Transcendentalism is a literary, philosophical, and cultural movement that began in New England in the mid 19th century. Its theories were espoused and encouraged by writers like Ralph Waldo Emerson and Henry David Thoreau. The ministers Frederick Henry Hedge and Theodore Parker were important transcendentalists, as was Sophia Peabody, Nathaniel Hawthorne’s wife.
The concept is based in theories preceding it. Most influential were the writings of the 18th century philosopher Immanuel Kant, who theorized that the only true knowledge was that which could be known instinctively instead of proved empirically. A vastly important additional influence was the work of the Romantic poets, particularly William Wordsworth and Samuel Taylor Coleridge. Some people refer to transcendentalism as American Romanticism.
Instead of embracing traditional Christian theory, Wordsworth and Coleridge believed that people had an innate sense of the spiritual, a spiritual knowledge that transcended what could be known empirically, or what could be corrupted by the senses. Transcendentalists were also reacting against the spiritual tradition of the Unitarian church, a non-trinitarian form of Christianity. Sometimes, they were also specifically opposed to the theories espoused during the Enlightenment and the Age of Reason.
Unitarians at that time embraced the idea that reason, science, and philosophy helped people to discover the purpose of life and the spiritual world. Those who adopted transcendentalism felt that scholarship directly interfered with innate knowing, and clouded the senses rather than clearing them for personal perception of the divine. The divine was there to be felt rather than something one had to be convinced of. Some straddled the fence on this issue; Emerson was both naturalist and transcendentalist. Many Unitarian ministers became transcendentalists at this time.
The poets and writers associated with this movement especially expressed the sense of awareness that could be had from being “in nature.” This was certainly a direct reflection of the English Romantic movement in poetry. Wordsworth and others specifically celebrated nature as the source of the divine, not just the outdoors and the natural manifestations of earth, but also the essence or nature of the human.
From Emerson’s work Nature the concepts of transcendentalism are well expressed:
"Standing on the bare ground, — my head bathed by the blithe air, and uplifted into infinite space, — all mean egotism vanishes. I become a transparent eye-ball; I am nothing; I see all; the currents of the Universal Being circulate through me; I am part or particle of God."
The sense in Emerson and writers like him is that the natural world allows people to shed the perceptual rational part of themselves, to instead engage actively with the divine.

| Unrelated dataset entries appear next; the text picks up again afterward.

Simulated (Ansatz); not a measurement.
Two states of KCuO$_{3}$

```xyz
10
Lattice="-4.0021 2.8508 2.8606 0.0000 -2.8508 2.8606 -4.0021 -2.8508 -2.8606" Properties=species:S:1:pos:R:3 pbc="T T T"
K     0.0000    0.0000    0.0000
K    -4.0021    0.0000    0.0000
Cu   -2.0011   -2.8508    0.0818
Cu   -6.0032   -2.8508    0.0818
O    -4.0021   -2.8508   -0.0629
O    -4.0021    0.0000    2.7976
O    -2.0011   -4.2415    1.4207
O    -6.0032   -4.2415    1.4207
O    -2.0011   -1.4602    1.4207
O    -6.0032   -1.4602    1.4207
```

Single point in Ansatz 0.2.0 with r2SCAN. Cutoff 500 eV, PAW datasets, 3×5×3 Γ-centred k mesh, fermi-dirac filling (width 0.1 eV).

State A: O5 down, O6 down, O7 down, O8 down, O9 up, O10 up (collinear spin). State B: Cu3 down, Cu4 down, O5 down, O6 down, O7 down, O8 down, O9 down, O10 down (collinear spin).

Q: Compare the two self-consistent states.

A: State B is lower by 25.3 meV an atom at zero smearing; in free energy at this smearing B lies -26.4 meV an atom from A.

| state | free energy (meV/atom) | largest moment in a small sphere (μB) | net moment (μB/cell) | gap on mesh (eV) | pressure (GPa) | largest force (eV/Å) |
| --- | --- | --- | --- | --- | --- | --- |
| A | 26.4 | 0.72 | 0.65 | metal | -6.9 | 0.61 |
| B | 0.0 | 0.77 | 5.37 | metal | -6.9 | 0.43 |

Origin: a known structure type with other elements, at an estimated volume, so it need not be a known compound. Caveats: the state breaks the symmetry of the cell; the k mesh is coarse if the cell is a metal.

Another extremely important work related to this movement is Henry David Thoreau’s Walden. The poetry of Walt Whitman, particularly Leaves of Grass, is a vital explanation of the movement. William Cullen Bryant and his master poem “Thanatopsis” are also important.
Another key feature of the movement was its growing respect and value for the position of women. It was out of transcendentalism that women in the United States would begin to campaign for the vote. This movement also embraced a transcendent love of all races, and took up the cause of unjust treatment of Native Americans and slaves. Not every transcendentalist was concerned about these reforms, but many of them used their instincts to listen to the human nature of essential equality, since humans are all, as Emerson said, “part or particle of God.”